View Full Version : cpvc vs aquapex
09-13-2005, 09:23 AM
As a preventive measure, we wish to replumb our copper piping, slab foundation, one-story home in central FL. This house is 14 years old. We have not had any problems except for flooding from faulty hot water heaters. This house is intended to be passed to a 3rd generation (presently occupied by 1st generation), so we are looking for the best, longterm solution. We have been given conflicting, diverse opinions from the local plumbers. We cannot ascertain which might be the better option, aquapex or cpvc? The majority of the new plumbing will be in the attic which can easily reach 150+ degrees for 6 months a year. Some of the new plumbing might have to be on the outside of the house, however, we will frame and stucco over those areas for concealment for protection and aesthetics. We will not be doing any of this work ourselves, only professionals will be hired.
09-13-2005, 10:17 AM
The most tried and true material of all? Copper... if you're concerned about longevity for the sake of future generations, copper has the history to back up its performance. On a side note: 14 years is not old for a home, do you really feel it's necessary to overhaul the entire home at this point? There shouldn't really be preventative measures to take with the system or structure unless it was cheaply/shoddily built in the first place, and it sounds like there aren't any problems with the place that need to be tended to (except the water heater). Homes and their systems are built to last a lot longer than 14 years, and it should be good to go for a looooong time... not all of them, mind you! But most of them...
09-13-2005, 12:15 PM
I agree, 14 years is not old at all. I would not change a thing unless you are aware of problems that you did not mention. In any event, copper is still the standard in the Northeast, but you are seeing pex more often now. CPVC is not widely used, but it works. Pex is a great choice when freezing is a concern. Running pipes in outside walls will ordinarily cause such a concern around here, but perhaps in Florida that is not much of a concern. CPVC pipe is flexible enough to withstand freezing fairly well, but its fittings do not fair so well. Pex has no problems with freezing. (Water will of course freeze, but not often break the tubing.) Pex will not have any problems with the heat in your attic either.
09-14-2005, 01:25 AM
Generally speaking, yes, I agree about copper, since I am originally from the northeast. The house is in one of many subdivisions within a 10,000+ acre development in Sarasota, FL. The reason for the replumb is that thousands of homes that are only 2+ years age, collectively in all of the subdivisions, have experienced multiple pinhole leaks at an alarming rate. We are in the process of a general remodel when one of our 7 year old hot water heater's seam split overnight, only to awaken to 5 inches of flooding throughout 90% of the home. With the humidity factor here in central FL, mold takes hold very rapidly, hence the preventive measure that many homeowners are now taking in these subdivisions, not to mention general water damage. So with a general contractor and plumber already on the premise, we thought of NOT having to go through a water issue again. Our water supplier in Sarasota, as a result of all the pinhole leaks, has added an anti-corrosive agent at the water treatment plant since Jan.'05. Also, the southeast corner of the USA has a very high mineral content in the water. And, it is my understanding from many sources who have done in-depth research, that pinhole leaks with copper is becoming an ever increasing problem overall throughout the USA. Thanks for your input and any other info you can share.

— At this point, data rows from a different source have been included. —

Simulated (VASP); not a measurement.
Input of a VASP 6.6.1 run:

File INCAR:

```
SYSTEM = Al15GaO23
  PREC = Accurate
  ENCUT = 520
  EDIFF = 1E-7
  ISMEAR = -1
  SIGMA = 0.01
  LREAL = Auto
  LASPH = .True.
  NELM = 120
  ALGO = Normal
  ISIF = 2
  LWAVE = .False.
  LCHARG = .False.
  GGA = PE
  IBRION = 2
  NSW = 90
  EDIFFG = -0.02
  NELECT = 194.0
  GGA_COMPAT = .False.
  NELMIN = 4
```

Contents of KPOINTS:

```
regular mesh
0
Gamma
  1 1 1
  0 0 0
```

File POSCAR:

I use cpvc A LOT . One thing about it,,,,,,can't be out in the sun. So cover it up if you use it. Have not used pex.Heard many good things about it but can't get homeowner's in the No.Va. area to get over their poly b. scare. We got burned REAL BAD here by the polybutelyne (sp?) break/rupture problem a few years ago.
You should call your local water authority and ask if any of the newer chemicals they are using adversly affects the make up of cpvc or pex. 'Course the first answer you are going to get is " Ah,,,,No dude" but keep pushing till you can talk with a real human who knows something.
master plumber mark
09-14-2005, 09:56 AM
copper type L is still the very best in any situatioin
take my word for it or gamble and throw the dice.
here are some threads to read then make your own conclusions.
it is your home
09-14-2005, 02:23 PM
MPM made it easy for all of us who don't want to type it all out again. I have been told in Florida that there are certain parts that the water is so corrosive that it eats more than just copper pipes. I certainly wouldn't want to be showering in that let alone drinking it. Cal brought up a very interesting point about certain chemicals affecting CPVC piping. A point worth considering. CPVC made me $323 last week on that particular job. UV damage and joint blew out under the sink. Switched it back to copper like it was to begin with.